1,800 rice bags 'lost'




CEBU CITY -- Will the persons responsible for the alleged loss of nearly 2,000 bags of grains please rise?
A vessel from Vietnam that delivered a rice shipment to Cebu is being held at the Cebu International Port (CIP), after the consignee complained that 1,823 sacks were missing.

The vessel Dai Phat was scheduled to leave the CIP, where it has stayed for two weeks, but the Visayan Agri Trading Philippines, through customs broker Alvin Palapo and lawyer Ralph Sevilla, objected to the Bureau of Customs' (BOC) decision to give the ship a clearance.
They said that documents submitted by the ship captain, like the cargo manifest and bill of lading, showed he had on board 78,000 bags of rice.
But only 76,177 were unloaded.
As a result, the Port of Cebu law division, under lawyer Edward James Dy Buco, ordered to hold the departure of the MV Dai Phat.

Rice importations have been more closely watched since the government lowered its importation target to between one million 1.3 million metric tons this year, the World Food Program said.
In its March 2011 bulletin, the agency reported that the Philippine private sector will be allowed to import 163,000 metric tons. The agriculture department is projecting an increase in local paddy production by 15 percent, over last year’s production levels.
With importation levels brought down, allegations of missing stocks are more pronounced.
Last June 17, Raffy Arrojo of Toledo Shipping Agency and Marine Services sent a letter to District Collector Ronnie Silvestre through Edgar Galeos, chief of the Port Operations Division.
In it, he requested a port clearance so the Dai Phat can proceed to other ports to load cargo.
Arrojo believes the BOC has no authority to detain, arrest or hold the vessel from leaving the CIP.
But Palapo and Sevilla said the BOC has the authority to hold the vessel, because they have evidence of "deliberate or unlawful discharge of manifested cargo," which is punishable under the Tariff and Customs Code of the Philippines.
Galeos told Silvestre, through chief of staff lawyer Dante Mararan, that the basis for holding the vessel is Section 2518 of the Tariff and Customs Code. This prohibits the unloading of manifested cargo in ports other than the designated port, which in this case is the CIP.
Galeos recommended to Silvestre that the vessel be detained for violating Section 2522 of the Tariff and Customs Code.

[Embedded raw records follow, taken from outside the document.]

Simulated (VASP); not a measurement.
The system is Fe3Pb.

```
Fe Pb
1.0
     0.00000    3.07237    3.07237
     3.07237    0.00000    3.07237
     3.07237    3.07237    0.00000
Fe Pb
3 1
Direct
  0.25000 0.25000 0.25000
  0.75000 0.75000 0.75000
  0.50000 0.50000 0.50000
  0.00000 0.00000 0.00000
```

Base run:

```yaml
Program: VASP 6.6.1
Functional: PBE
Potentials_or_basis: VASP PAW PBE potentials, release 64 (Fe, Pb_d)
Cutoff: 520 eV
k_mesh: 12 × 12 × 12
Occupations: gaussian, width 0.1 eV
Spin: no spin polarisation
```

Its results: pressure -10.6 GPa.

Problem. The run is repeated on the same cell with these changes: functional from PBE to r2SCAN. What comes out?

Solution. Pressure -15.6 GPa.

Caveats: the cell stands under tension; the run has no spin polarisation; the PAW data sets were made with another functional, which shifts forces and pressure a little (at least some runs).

The law provides that the vessel will only be fined P2,000, at most, unless the disappearance of the articles was not due to the negligence of the master of the vessel.
Dy Buco agreed with the recommendation of Galeos that the vessel ought to be detained, for violating provisions of the Tariff and Customs Code.
“There is no denial on the part of the vessel master that there was short delivery and there’s no explanation also that the disappearance of the rice was not due to negligence,” Dy Buco said in his comment.
The National Food Authority (NFA) could not yet determine how Visayas Agri Trading was able to import rice of that quantity.
NFA-Central Visayas Regional Information Officer Ma. Lucia Rosales said she will look into their records to find out whether the firm is authorized by the government to import rice.
In Manila, the BOC under Commissioner Angelito Alvarez recently seized 80 20-footer container vans containing about 40,000 bags of rice, because of reports that sugar was mixed with the grains.